The popular and just ruler of Vallabhi, King Yuvanashva, is an obedient son and an equally devoted husband to his wives. But even the happiest of homes have secret tragedies hidden in their midst. Shilavati, the king’s mother, refuses to give him permission to join the famous battle of Kurukshetra, because the king is unable to sire a worthy heir for his throne despite years of devotion and rituals. Finally, out of sheer desperation he turns to Yaja and Upajaya, two powerful sages, who create a magical potion that when taken by his queens will impregnate them.

But what happens next is unexpected, King Yuvanashva accidentally ends up drinking the potion. Here arises a series of complications; a pregnant king? What happens to his son, Mandhata, who is unaware of the circumstances of his birth?

And perhaps the greatest irony of the tale is that the virile King faces his life’s greatest dilemma, when the great upholder of virtue (Dharma) and the epitome of manhood longs to hear his son call him ‘Mother’ just once, before he breathes his last. A rich and complex weave of tales intersecting both the Ramayana and the Mahabharata and its characters, The Pregnant King takes its readers through a journey of realism and contemporary ideologies that seem to haunt mankind not just today, but also in a world built 2,000 years ago.

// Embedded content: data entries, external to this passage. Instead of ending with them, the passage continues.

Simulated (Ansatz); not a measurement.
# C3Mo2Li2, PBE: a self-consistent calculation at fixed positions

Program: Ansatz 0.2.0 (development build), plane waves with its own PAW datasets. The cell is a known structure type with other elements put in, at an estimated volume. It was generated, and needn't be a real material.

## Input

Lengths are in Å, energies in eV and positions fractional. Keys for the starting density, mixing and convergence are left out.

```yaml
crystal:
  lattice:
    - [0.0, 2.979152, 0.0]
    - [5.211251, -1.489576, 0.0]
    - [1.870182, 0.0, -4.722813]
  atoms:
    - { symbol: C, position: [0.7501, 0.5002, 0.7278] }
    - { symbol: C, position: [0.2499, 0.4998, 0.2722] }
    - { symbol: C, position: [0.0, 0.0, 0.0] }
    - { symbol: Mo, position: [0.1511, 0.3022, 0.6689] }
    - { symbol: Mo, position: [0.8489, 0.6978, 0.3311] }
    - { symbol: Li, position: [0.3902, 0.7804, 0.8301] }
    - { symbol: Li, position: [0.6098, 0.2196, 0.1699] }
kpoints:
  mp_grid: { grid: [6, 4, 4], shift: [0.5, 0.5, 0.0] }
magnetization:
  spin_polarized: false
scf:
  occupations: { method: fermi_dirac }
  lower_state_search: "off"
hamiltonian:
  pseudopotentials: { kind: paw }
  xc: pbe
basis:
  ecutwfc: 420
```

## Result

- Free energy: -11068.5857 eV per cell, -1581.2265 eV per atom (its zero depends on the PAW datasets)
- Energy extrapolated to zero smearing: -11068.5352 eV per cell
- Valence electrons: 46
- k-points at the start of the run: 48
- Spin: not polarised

The novel does not end here though. We are introduced to Shilavati, who cannot rule as a king because she is a woman, Pruthalashva, who must sire a child because he is a man, a Yaksha named Sthunakarna, who surrenders his manhood so that Shikhandi (a woman) can become a man and a husband, and later reclaims it, and of the great warrior Arjuna with his many wives, who is forced to disguise himself as a woman when a nymph castrates him. And in this journey, we witness King Yuvanashva’s struggle to be just to all, his conflict with himself, and his duty to bring about Dharma in his kingdom.